Trump, who revels in being unpredictable, has reignited speculation over the seriousness, scope and strategy behind his tariff policies. However, a cursory glance at the size of the trade surpluses the targeted countries have with the US – the three economies have the largest bilateral surpluses with the US along with the euro zone – shows Trump is behaving true to form.

Deeply suspicious of trade, which he views through the narrow and superficial lens of bilateral balances, Trump is going after countries with large surpluses with the US. In the eyes of the president-elect and his advisers, any nation that enjoys a hefty surplus with the US must be stealing well-paid manufacturing jobs from the US, hollowing out the middle class.

China has the largest surplus with the US and has gone from being a net importer of cars, when the US-China trade war began in 2018, to the world’s biggest exporter. Beijing is engaged in a geopolitically fraught and consequential trade dispute with Washington, one that unleashed the current wave of protectionism and led to the fragmentation of the global economy.
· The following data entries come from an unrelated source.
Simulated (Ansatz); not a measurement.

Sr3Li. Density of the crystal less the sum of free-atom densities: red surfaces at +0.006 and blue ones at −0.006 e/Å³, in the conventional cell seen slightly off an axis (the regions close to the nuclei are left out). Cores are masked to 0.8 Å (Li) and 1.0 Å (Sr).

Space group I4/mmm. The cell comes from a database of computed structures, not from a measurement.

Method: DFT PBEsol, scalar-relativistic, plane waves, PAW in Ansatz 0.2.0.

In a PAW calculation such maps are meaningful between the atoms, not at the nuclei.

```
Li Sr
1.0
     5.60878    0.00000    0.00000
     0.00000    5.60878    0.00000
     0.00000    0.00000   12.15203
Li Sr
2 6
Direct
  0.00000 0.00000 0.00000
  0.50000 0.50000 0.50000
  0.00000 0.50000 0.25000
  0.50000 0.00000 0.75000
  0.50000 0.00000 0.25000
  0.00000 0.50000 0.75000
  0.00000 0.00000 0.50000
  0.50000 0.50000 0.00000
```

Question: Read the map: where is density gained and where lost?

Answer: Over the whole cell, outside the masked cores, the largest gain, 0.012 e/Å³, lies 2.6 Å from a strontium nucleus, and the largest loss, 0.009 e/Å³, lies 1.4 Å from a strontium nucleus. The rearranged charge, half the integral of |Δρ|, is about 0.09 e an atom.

While the US has reduced its trade dependence on China since 2018, the European Union (EU) has become more reliant on the country as a supplier of manufactured goods, particularly technologically intensive ones such as batteries and other components critical to electric vehicles (EVs). This increases “the potential for future clashes between EU and US national security policies”, the Peterson Institute for International Economics said in a blog in August.

As China’s economy slowed sharply, Europe’s exporters have had to rely on US demand to pick up the slack. Nowhere is this more apparent than in Germany whose trade surplus with the US alone accounts for 40 per cent of the EU’s total, according to GlobalData TS Lombard.